By Erica Grieder

As governor of Texas, Greg Abbott has rarely exceeded expectations.

But seldom has Abbott disappointed Texans as profoundly as he did this week.

On Friday, the Republican governor announced that Texas will become the first state to opt out of the refugee resettlement program, under a new approach announced by President Donald Trump last year.

This decision is a deeply saddening one, at odds with the values of the city of Houston and the state, both of which have a long history of welcoming refugees, who in many cases have left their home countries to escape persecution, war or violence.

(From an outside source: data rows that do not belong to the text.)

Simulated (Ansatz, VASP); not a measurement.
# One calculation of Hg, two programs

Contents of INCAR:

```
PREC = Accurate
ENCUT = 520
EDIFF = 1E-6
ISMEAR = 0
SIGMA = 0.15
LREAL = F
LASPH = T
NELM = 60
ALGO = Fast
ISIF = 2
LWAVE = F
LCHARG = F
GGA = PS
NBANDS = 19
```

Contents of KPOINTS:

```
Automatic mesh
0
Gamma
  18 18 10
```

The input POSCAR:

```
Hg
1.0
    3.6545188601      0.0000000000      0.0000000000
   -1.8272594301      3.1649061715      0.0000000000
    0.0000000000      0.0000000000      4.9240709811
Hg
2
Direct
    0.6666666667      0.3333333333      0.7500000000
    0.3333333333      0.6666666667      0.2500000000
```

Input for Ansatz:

It also raises some real questions about the caliber of Abbott’s political instincts. A day before he announced this decision, Houston-area advocates were confident that he would continue the state’s legacy of resettling refugees.

“I can’t imagine, really, that Texas is going to be labeled as a state that does not welcome others,” said Ali Al Sudani, the senior vice president of programs for Interfaith Ministries for Greater Houston, when I spoke to him on Thursday.

Al Sudani began working with IMGH as a beneficiary of its services, having come to Houston from Iraq as a refugee. He told me he was hopeful that Abbott would make the right decision eventually.

Most Houstonians, he explained, are on the same page when it comes to refugees: “We have the support from the business community, the faith community, the civic community — all of them.”

Natalie Wood, the senior vice president of programs for Catholic Charities of the Archdiocese of Galveston-Houston, was similarly optimistic on Thursday, when I asked her for the state of play.

“We do believe in prayer, and we do have strong faith, and we know that usually, in the end, goodness prevails,” she explained.

I asked her what would happen if Abbott declined to opt in to the program, just on the off chance he decided to do such a thing.

“Oh…” said Wood. “Well, I imagine if the governor doesn’t sign, there would be a lot of people who would raise their voices in protest.”